I fully agree with you that the ending sends this already bizarre movie on a complete tail spin. As you said, the movie was very creative and weird up until that point with subtle yet significant explorations of father-son relationships, love, friendship, insecurity and life in general.
I buy the idea that Hank was a runaway who had spent an uncertain amount of time in the forested region behind Sarah's house, stalking her and dreaming up various fantasies of the both of them together, all while him ofcourse, being increasingly depressed and schizophrenic. And just as he is about to commit suicide, Hank spots a dead body at the shore and his lost mind latches on to its idea of sanity; bringing the body to life. And the rest of the movie is an exploration of Hank making his way from the shore to Sarah's house. And it is on this journey that, through his interaction with Manny, we slowly learn of his reality and his assessment of life and what it means to him. Amidst all the farting and erections, some poignant observations were made, all the more accentuated by the consistently held uncertainty of how much of what we're seeing is real and how much is the imagining of our protagonist.

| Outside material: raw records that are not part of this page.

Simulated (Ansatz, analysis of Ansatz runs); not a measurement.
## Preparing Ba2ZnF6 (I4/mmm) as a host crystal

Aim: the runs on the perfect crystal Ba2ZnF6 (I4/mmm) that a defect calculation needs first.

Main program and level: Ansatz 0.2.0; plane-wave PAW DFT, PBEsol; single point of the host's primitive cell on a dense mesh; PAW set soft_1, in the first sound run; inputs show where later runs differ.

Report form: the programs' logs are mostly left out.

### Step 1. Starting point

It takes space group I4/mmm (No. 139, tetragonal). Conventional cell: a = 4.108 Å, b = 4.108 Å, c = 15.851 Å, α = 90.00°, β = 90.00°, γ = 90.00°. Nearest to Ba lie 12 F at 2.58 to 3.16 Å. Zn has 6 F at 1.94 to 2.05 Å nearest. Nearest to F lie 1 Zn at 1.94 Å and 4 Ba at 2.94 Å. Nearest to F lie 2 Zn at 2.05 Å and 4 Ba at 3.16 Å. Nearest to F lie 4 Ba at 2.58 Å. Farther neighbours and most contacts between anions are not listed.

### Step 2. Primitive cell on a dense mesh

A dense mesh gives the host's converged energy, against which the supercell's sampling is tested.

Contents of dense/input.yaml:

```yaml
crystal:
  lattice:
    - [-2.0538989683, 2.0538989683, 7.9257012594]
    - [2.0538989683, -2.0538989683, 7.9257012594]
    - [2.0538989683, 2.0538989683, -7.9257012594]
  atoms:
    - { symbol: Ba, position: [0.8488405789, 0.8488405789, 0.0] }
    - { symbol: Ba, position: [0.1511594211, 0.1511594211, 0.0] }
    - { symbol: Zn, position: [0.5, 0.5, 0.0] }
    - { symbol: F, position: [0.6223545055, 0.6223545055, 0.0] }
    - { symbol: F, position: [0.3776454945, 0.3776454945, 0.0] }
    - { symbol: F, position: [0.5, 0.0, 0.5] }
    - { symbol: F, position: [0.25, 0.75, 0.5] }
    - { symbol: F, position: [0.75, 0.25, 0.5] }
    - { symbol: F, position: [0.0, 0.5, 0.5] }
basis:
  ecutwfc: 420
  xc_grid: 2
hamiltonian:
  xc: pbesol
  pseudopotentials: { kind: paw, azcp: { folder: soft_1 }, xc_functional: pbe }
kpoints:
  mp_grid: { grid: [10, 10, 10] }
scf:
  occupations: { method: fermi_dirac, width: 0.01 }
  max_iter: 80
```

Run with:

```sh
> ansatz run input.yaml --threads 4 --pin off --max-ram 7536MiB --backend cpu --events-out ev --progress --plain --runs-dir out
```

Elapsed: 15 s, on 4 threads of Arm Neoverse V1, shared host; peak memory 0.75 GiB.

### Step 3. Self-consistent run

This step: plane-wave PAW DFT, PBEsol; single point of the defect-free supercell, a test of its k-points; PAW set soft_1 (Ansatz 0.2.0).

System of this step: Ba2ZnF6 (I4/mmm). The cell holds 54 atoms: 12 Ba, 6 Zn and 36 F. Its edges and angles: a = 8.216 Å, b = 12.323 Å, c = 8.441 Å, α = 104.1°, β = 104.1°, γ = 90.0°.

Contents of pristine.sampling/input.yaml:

I believe that in the last 5-10 minutes, several revelations are made about how things had actually transpired, finally bringing everything around and settling the uncertainty. And yet again, just when we as viewers have come to terms with the events that transpired and have made sense of it all, it was quite daring of the filmmakers to once again set everything haywire via a beautifully scored, wordless few minutes of gaping civilians and Hank, with Hank's father even laughing, and Manny farting away into the setting sun.
The ending made me smile because in fact it was quite beautifully done, what with it hinting that Manny was in fact a super powered corpse, who had over the course of the movie been significantly humanized, albeit arguably through Hank's thoughts and personality alone, it was exhilarating to see him fart away to freedom; freedom from the condescending, judgmental robot folk that were to take Hank away. But then again, it jeapordizes the rest of the movie.
These sort of movies which do not conform to any genre by sheer choice are something we need more of in hollywood. We have far too much of a pre-conceived notion of what a movie that we choose to watch is supposed to be like and as a result, once in a while when a movie with such annoying ambiguity pops up we find it unsettling.
I choose to see the end as the artistic license of the makers to forego what so ever pretentiousness it had thus far embraced and turn everything around to leave us asking and contemplating what it is we'd just seen(atleast for those who made it to end, because let's face it, there can't be many who'd have sat through all of it xD)
Anyway, that's just my two cents. I think the movie was well made and unique with an incredibly original idea. Overall it definitely didn't seem to have a point, but I got the feeling that WAS it's point, to make us ask ourselves whether it had any. :)
I'm sorry this is getting too long but I also had to say, the movie was a potent mix of fantasy and psychology. There are several reasons to believe it was all Hank's mental instability alone, that he dreamt up a conversation with a dead man and made himself face society, but then again this line of thinking encounters problems when we consider the specifics. For example, while the distance from the shore to the house is shown at the end as one that could be traversed in just a couple of minutes, it puts to question the scene of Hank and Manny making their way on the narrow pipeline over the river. Once again that could have been an exaggerated imagining of the natural surroundings by Hank but to claim that the situations that Hank found himself in AS WELL AS HOW he managed to overcome them are BOTH hallucinations, greatly weakens its plausibility. For some semblance of sense, we must align that the settings that Hank found himself in were real, it was just his perception of the surroundings and the way he dealt with them that was potentially imagined. And secondly and more importantly, the time that has passed over the course of the movie is about 2-3 days, I recall having seen nighttime thrice, which in real time, would mean the corpse would have well begun it's process of rotting and would not maintain it's shape and form as shown in the movie. All of this further displaces the movie from one of any definite meaning to one of a mere exploration of a man's descent to insanity and society's subsequent introductory treatment of said maniac.